ID: HR25-1427
Presenting author: Humberto Rotondo

Presenting author biography:

Humberto has a background in law, coupled with years of experience in drug policy reform nonprofits. He works as HR Manager at Youth RISE, a youth-led network promoting evidence-based drug policies and harm reduction strategies, and as Fundraising Director at Proyecto Soma, a Peruvian risk/harm reduction and communications NGO.

The cost of informal economies on harm reduction civil society organizations grantees: a Global South perspective.

Humberto Rotondo
Besides drug-related issues stemming from prohibition, one of the main problems that the Latin American Region and the wider Global South faces is the prevalence of informal economies. The International Labour Organization defines it as "all economic activities by workers and economic units that are – in law or in practice – not covered or insufficiently covered by formal arrangements.".
Civil Society Organizations (CSOs) from the Global South are not exempt from this phenomenon, especially those related to harm reduction and drug policy reform. Youth RISE, a CSO that mobilizes youth to be engaged in full-spectrum harm reduction and drug policy reform to promote health and human rights, has been able to attest this through its Annual Small Grants Program, which distributes funds amongst its volunteer International Working Group Members and their organizations/initiatives from all over the world.

The proposed presentation will anonymously share findings and common trends among Youth RISE's small grantee CSOs from 2020 to 2024, with an emphasis on analyzing the difficulties these organizations had to go through at the stages of fund reception, execution and reporting, when facing both the complete lack of or deficient legal frameworks for receiving and implementing grants in the Global South.

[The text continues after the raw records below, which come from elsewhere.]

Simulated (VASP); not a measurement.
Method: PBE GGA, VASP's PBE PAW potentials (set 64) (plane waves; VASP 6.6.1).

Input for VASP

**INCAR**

The presentation will end with recommendations on how to start tackling the issue of the difficulties of grant reception and implementation due to informality and of how to ease the inherently imbalanced relationship between grantor and grantee. All of these issues are exacerbated by working in stigmatized topics.

Even though the presentation will only analyze the experience of a single grant distributor, the difficulties found in it will without a doubt resonate with many emergent organizations from the Global South, as well as with grant distributors from the Global North, both having to deal with the transactional costs of informality.